Filtered Relations

LaRetta · June 12, 2009

We daily run automatic email notices. I have a table called ProjectSchedules (ProjSch). It contains one StartDate and, if it is Substantial Completion date, there is the unique ID (CapReq) in the SubstComplID field. If it is Construction Start date then the unique CapReqID is in the ConstStartID field.

I have a table of email notices. If Substantial Completion date falls within the date specified (today plus the global), then I need to send an email. I can ignore it if an once an email for that purpose and that ID has been sent. Substantial Completion is called eCode H and Construction Start is called eCode G. So if CapReq 1 has already been sent an eCode H, it should NOT appear in the Substantial Completion portal.

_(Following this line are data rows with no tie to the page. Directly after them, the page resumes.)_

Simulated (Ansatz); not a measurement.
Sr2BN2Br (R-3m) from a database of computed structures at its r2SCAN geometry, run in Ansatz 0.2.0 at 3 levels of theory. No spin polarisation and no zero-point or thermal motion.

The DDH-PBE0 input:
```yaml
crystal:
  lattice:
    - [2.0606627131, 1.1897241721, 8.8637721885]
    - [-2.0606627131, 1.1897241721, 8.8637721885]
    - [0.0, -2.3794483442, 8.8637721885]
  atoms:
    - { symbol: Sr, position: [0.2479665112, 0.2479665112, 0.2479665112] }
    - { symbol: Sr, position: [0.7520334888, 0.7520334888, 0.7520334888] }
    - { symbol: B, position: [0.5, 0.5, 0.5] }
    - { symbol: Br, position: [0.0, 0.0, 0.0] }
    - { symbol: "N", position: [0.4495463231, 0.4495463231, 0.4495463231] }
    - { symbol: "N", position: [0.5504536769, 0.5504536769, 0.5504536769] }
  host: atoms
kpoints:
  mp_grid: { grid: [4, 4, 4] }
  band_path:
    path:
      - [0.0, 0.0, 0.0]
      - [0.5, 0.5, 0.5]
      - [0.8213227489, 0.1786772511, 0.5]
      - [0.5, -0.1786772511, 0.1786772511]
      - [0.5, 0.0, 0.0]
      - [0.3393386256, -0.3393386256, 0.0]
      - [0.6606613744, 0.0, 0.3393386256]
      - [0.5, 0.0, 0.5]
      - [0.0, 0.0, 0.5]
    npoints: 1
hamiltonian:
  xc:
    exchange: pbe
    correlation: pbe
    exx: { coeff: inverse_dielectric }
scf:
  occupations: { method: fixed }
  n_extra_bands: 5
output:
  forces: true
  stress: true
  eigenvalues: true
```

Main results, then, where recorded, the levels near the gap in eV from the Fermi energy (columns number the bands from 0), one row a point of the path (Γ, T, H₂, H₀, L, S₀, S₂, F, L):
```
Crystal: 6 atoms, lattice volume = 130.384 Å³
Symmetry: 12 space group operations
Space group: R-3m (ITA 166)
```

I could perform find but both tables are large and it seemed easier to look at the portal daily and send any related records. And that is similar to how the other auto emails are handled anyway.

Note that I have the portal on the eMail table but I don’t need to know which children are related to each email because the email table contains many emails which AREN’T eCode G or H. I just need one portal with all Substantial Complete which haven't been set and are within the timeframe and same with Construction Start. I cannot change the ProjSch table nor do I want to add a field to it (I do not want to mark the ProjSch records).

The process feels a bit clunky and I would appreciate ideas on improving it (please view attached file). Thank you in advance for any suggestions.

Schedules.zip

comment · June 12, 2009

Don't you need to CREATE the email records? I don't quite see how the portal helps in that. I didn't go too deep into this, but I think I would find the relevant ProjectSchedules records and import them into the eMails table - with a concatenated field preventing duplicates through validation.

LaRetta · June 12, 2009

Don't you need to CREATE the email records? I don't quite see how the portal helps in that.

Yes, I need to create the emails. And the portal IS the find. I only display the portal to show you how I want to restrict the record-set. I feel it is faster to use a relationship than perform a find, since the number of records in both tables are huge and will continue to grow.

So I will GTRR to this 'portal set' and then import them. With the proper relationship in place, the portal can be checked many times a day to see if there are any children to send. A check for If [ portal::ProjSch ] is much quicker than performing a full find each time, no? And it can be checked several times a day. That's why I prefer using a relationship.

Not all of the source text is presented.